Observability (OpenTelemetry)¶

TuFT includes optional OpenTelemetry integration for:

Traces (distributed tracing across HTTP → controllers → Ray actors)
Metrics (request/workflow + resource metrics)
Logs (Python logging bridged into the OpenTelemetry log pipeline)

This document explains both how to enable telemetry and how TuFT wires it internally (what gets recorded, correlation keys, and how to extend instrumentation).

Table of Contents¶

Quick start
Exporters and configuration
What TuFT records
- Traces
- Metrics
- Logs
Correlation / share keys
Context propagation (Ray actors)
Developer guide
Recommended collector configuration
Troubleshooting
End-to-end example

Quick start¶

Enable telemetry in tuft_config.yaml:

telemetry:
  enabled: true
  service_name: tuft
  otlp_endpoint: http://localhost:4317
  resource_attributes:
    deployment.environment: production
    service.version: 1.0.0

Note: resource_attributes allows you to attach custom metadata to all telemetry data. Common attributes include:

deployment.environment: e.g., production, staging, development

service.version: your application version

service.namespace: logical grouping of services

host.name: hostname of the machine

Custom attributes for your organization (e.g., team, region)

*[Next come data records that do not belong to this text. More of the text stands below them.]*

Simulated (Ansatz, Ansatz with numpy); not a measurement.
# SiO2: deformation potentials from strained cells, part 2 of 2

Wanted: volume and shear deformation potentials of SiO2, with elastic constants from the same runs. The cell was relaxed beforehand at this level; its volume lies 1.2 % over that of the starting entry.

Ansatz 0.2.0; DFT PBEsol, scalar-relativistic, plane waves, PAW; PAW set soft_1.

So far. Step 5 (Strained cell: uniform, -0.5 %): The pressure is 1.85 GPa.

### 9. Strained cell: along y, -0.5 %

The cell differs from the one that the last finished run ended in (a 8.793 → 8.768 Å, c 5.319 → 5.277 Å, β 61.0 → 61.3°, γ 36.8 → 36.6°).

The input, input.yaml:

Alternatively set the endpoint via env var:

export TUFT_OTLP_ENDPOINT=http://localhost:4317

Debug mode (prints to console exporters):

export TUFT_OTEL_DEBUG=1

Exporters and configuration¶

TuFT initializes OpenTelemetry providers at CLI startup and uses one of two exporter modes:

Console exporters if TUFT_OTEL_DEBUG=1
OTLP gRPC exporters otherwise

The endpoint resolution order is:

telemetry.otlp_endpoint from config
TUFT_OTLP_ENDPOINT environment variable
OpenTelemetry exporter default endpoint (if neither is provided)

TuFT exports:

traces via OTLPSpanExporter (gRPC)
metrics via OTLPMetricExporter (gRPC)
logs via OTLPLogExporter (gRPC)

Resource metadata:

service.name is set to telemetry.service_name
additional resource attributes can be attached via telemetry.resource_attributes

What TuFT records¶

Traces¶

TuFT produces spans at several layers:

HTTP server spans: FastAPI is instrumented when telemetry is enabled.
Controller spans: training/sampling operations create spans such as:
- training_controller.create_model
- training_controller.run_forward
- training_controller.run_forward_backward
- training_controller.run_optim_step
- training_controller.save_checkpoint
- sampling_controller.create_sampling_session
- sampling_controller.run_sample
- future_store.execute_operation
Persistence spans: Redis operations create spans such as:
- redis.SET, redis.GET, redis.DEL, redis.SCAN
Backend / actor spans (when running with Ray):
- spans inside model actors (e.g. HuggingFace backend) are linked via propagated context
- examples include hf_model.forward_backward, hf_model.optim_step, hf_model.save_state, etc.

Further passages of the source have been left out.